Critic Consensus: No consensus yet.
All Critics (31) | Top Critics (11) | Fresh (29) | Rotten (2) | DVD (2)
Two or Three Things I Know About Her is one of the most beautiful films of the young Jean-Luc Godard, a great French cineaste, poet and frustrated lover.
Based on a series of magazine articles, the movie was made around the time Godard abandoned conventional narrative almost entirely for what he dubbed the cinematic essay.
This is unashamedly intellectual, discursive, noodling film-making, a cinema of ideas, conceived in a language that is demanding, but not totally opaque.
he her in the title of Jean-Luc Godard's 1967 film is meant to be Paris. There is, however, another 'her.'
Despite an aura of wistfulness, and a certain power that accrues from the disjunction between the story of a vulnerable, life-hardened woman, the chaotic collision of sound and image, and the ham-handed political lessons, this film never moves me.
Raoul Coutard's Techniscope cinematography contemplates an espresso, filling the screen in monumental close-up with a rotating vortex of bubbles and foam.

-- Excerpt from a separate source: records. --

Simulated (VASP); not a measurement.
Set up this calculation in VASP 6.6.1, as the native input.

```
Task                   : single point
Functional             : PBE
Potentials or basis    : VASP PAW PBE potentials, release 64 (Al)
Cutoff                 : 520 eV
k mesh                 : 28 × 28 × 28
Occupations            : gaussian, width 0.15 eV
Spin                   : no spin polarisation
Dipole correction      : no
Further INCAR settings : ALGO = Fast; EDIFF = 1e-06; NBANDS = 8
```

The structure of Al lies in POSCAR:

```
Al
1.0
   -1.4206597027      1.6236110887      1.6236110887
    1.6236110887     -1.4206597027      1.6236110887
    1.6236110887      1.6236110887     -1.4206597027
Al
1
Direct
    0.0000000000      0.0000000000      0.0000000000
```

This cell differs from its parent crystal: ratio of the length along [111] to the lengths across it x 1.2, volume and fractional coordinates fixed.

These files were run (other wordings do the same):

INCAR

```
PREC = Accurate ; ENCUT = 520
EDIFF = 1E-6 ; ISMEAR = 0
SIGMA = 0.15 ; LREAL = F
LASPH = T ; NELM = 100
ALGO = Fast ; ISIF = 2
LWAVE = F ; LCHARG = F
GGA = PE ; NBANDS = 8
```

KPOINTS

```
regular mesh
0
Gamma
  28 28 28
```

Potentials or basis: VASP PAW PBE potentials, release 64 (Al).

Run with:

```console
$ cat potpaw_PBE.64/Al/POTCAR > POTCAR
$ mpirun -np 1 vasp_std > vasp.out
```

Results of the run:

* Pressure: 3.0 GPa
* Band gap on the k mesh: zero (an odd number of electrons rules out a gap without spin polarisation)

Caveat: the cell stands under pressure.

The pinnacle of Godard's art. Probing, uncertain, hesitant, humble, lyrical and profound
a wide-ranging cinematic essay that may seem scattershot and abstract on first viewing, but rewards more and more with each repeated experience
From now on, Godard's films will become film essays and then cine-tracts. 2 or 3 Things I Know About Her is the dividing line.
A marvel that equals anything in Godard's 1960s output.
The dualities that abound in Jean-Luc Godard's 2 or 3 Things I Know About Her are ubiquitous at whatever starting point one chooses.
It's a vexing film that teases with sex and serves up radical politics. But it has extraordinary alchemical powers, turning the most ordinary environment -- a young couple's suburban flat -- into a minefield of ideas.
Be warned: "Two or Three Things I Know About Her" is one of Jean-Luc Godard's "difficult" films. The premise is a grabber -- an attractive Parisian woman lives with her husband and son, but secretly prostitutes herself to help pay the bills -- but the action is tedious and hardly titillating. There is really no "plot." No sense of events which move a story forward. There is only a situation. It's often debated whether the titular "Her" refers more to the woman or the city of Paris. Either is possible. Certainly, lead character Juliette reveals very little of herself -- either emotionally or physically -- and, frankly, actress Marina Vlady gives a rather flat performance (a café scene with a cynical Juliet Berto had me wishing she had starred instead). Godard's attention strays to multiple other women around the city (many of whom break the fourth wall and introduce themselves to the viewer), and he's also distracted by countless construction sites (a symbol of gentrification and government intrusion) and, of course, any billboard, marquee or product advertisement he can find. The script is less about the specifics of Juliette's life, and more about a progress-crazed metropolis where selling oneself (literally) becomes necessary to keep up. It's a consumer world where the electricity man nonchalantly intrudes on a woman in her bathtub, and the tricks pay with grocery items rather than cash. The jaded pimp even watches his girls' children while sex occurs in adjacent rooms. The film feels more like a personal essay than a story -- Juliette recurrently speaks to the camera, and Godard himself wears out his welcome as a narrator, churning through heady thoughts in an intense, intimate whisper. As in many of his other '60s films, he is fixated on American imperialism and Vietnam, as well as the flighty connection between language and the reality which it presumes to describe. At one point, Juliette muses, "I know they're my eyes because I see with them. I know they're not my knees or whatever, because I've been told so. Suppose I hadn't been told so?" Your reaction to this film will depend a lot on how receptive you are to this sort of arid philosophizing.
Super Reviewer
a film about, well, everything. by being about everything the film wasnt really about anything until the very end when it revealed a message that was fairly profound. although the film possessed many of the artistic signatures of godard, his normal storytelling and dialogue emphasis was missing. as a plot driven film it might have been powerful, as a documentary it might have been interesting, as sort of a hybrid of the two it felt more like disconnected and random sequences providing short and limited commentary on various cultural issues. in the end two issues hit home and are finally presented clearly, consumerism and manotany, they are presented with bias, but the commentary is worth attention. in the end, godard might have accomplished a certain task, but the film fell mostly empty.
To hell with stories! Goddard don't need no damn story! This film is a conundrum, because it's very hard to tell whether it's making fun of pretentious movies or being pretentious itself. The presence of the whispering narrator gives you the sense of either an anthropologist hiding in underbrush spying on his subject or a director commentating on his film as it plays. The strangest thing about this film is that it knows it's a film, and its characters know that they're characters in a film. It's a really disorienting effect.
I enjoyed it to a certain extent. It's good but it's pretty much average late 60s Godard masturbation. I would suggest seeing Pierrou le Fou if you have to pick a late 60s Godard.